Sony Co-Chairman Amy Pascal today responded strongly in the negative to accusations from AMPAS member David Clennon that the Oscar nominated Zero Dark Thirty promotes the acceptance of torture. Clennon said Friday that he would not be voting for the Kathryn Bigelow directed film because it “makes heroes of Americans who commit the crime of torture.” Zero Dark Thirty is up for five Academy Awards this year including Best Picture. Speaking at an anti-torture protest in downtown LA on Friday, the actor also urged other Academy voters to follow his lead. The Emmy-winning Clennon played ad executive Miles Drentel on TV series thirtysomething back in the late 1980s. He has also appeared in more recent years on shows like NCIS and Weeds and as a Senator in Clint Eastwood’s J. Edgar. Here is Amy Pascal’s statement:
“Zero Dark Thirty does not advocate torture. To not include that part of history would have been irresponsible and inaccurate. We fully support Kathryn Bigelow and Mark Boal and stand behind this extraordinary movie. We are outraged that any responsible member of the Academy would use their voting status in AMPAS as a platform to advance their own political agenda. This film should be judged free of partisanship. To punish an Artist’s right of expression is abhorrent. This community, more than any other, should know how reprehensible that is. While we fully respect everyone’s right to express their opinion, this activity is really an affront to the Academy and artistic creative freedom. This attempt to censure one of the great films of our time should be opposed. As Kathryn Bigelow so appropriately said earlier this week, ‘depiction is not endorsement, and if it was, no artist could ever portray inhumane practices; no author could ever write about them; and no filmmaker could ever delve into the knotty subjects of our time.’ We believe members of the Academy will judge the film on its true merits and will tune out the wrongful and misdirected rhetoric.”

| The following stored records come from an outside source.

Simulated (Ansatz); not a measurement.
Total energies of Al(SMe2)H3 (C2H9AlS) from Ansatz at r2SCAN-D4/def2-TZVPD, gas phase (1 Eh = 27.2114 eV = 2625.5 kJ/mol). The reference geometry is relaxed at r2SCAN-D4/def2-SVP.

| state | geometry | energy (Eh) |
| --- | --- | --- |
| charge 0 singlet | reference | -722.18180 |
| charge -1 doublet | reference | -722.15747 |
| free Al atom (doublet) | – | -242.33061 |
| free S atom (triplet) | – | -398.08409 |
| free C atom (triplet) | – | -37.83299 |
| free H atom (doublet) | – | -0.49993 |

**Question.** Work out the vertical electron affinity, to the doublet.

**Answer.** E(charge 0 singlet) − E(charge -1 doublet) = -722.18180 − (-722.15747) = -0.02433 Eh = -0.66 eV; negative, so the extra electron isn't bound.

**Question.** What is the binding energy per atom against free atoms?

The controversial depiction of torture in Zero Dark Thirty has attracted attention from Washington DC too. In December, Senate Intelligence Committee Chair Sen. Dianne Feinstein (D-Calif.) and Sens. John McCain (R-Ariz) and Carl Levin (D-Mich) wrote Sony Pictures’ Michael Lynton claiming the film was “grossly inaccurate” on the use of torture and similar techniques to acquiring informantion about the whereabouts of Osama bin Laden. On January 2, the Senate Intelligence Committee announced it would review CIA records of contact officials may have had with Bigelow and screenwriter Mark Boal. In letters written in December and released on January 3rd, the same trio of Senators asked Acting CIA Director Michael Morell if “the filmmakers could have been misled by information they were provided by the CIA” in regards to the role torture actually played in getting intelligence that lead to locating bin Laden. Bigelow herself touched on the subject at Zero Dark Thirty’s DC premiere on January 8. “We had no agenda in making this film and were not trying to generate controversy. Quite the contrary. Mark and I wanted to present the story as we understood it, based on the extraordinary research that Mark did,” she said. Bigelow was snubbed for a nomination for Best Director by the Academy this year even though the film itself was honored in several categories and Boal got a Best Original Screenplay nomination.